Friday, April 6, 2018

Delhi Metro Design Problem: Spring Hibernate and Core Java

Coding Exercise for Designing Smart Card System for Delhi Metro.

1. Requirement Scope

  1. Develop an API to calculate total footfall on a given station ( swipe in + swipe out)
  2. API to generate per card report on demand i.e. print all journey details for a given smart card - source station, destination station, date & time of travel, balance, fare, etc.

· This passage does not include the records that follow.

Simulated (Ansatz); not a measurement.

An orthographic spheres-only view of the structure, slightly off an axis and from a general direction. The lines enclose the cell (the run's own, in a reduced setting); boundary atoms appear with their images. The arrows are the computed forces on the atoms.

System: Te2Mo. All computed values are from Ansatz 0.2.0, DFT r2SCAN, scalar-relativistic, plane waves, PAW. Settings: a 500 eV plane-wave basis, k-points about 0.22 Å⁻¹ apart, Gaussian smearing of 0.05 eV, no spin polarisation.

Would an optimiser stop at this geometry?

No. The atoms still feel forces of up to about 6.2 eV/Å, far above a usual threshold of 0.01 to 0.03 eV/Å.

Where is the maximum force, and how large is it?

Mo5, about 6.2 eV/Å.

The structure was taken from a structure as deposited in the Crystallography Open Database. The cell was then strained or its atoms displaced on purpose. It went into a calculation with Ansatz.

Detailed problem statement

Coding Exercise for Designing Smart Card System for Delhi Metro. implement ‘Metro Smart Card System’ (MSCS) for Delhi city. For application assume there is a single metro line covering 10 stations linearly. The stations name are A1, A2, A3, A4, A5, A6, A7, A8, A9, A10 as shown below. The travel can be in any direction.
Travelers have smart cards that behave just like any regular debit card that has an initial balance when purchased. Travelers swipe-in when they enter a metro station and swipe-out when they exit. The card balance is automatically updated at swipe-out.
Objective of the exercise is to create an automated system that has following functionalities:
  1. Card should have a minimum balance of Rs 5.5 at swipe-in. At swipe-out, system should calculate the fare based on below strategies set at the start of the day. The fare must be deducted from the card.
  2. Card should have the sufficient balance otherwise user should NOT be able to exit. Weekday – Rs. 7 * (Number of stations traveled) Weekend – Rs. 5.5 * (Number of station traveled if it’s Saturday or Sunday) (* there can be more such fare strategies in future)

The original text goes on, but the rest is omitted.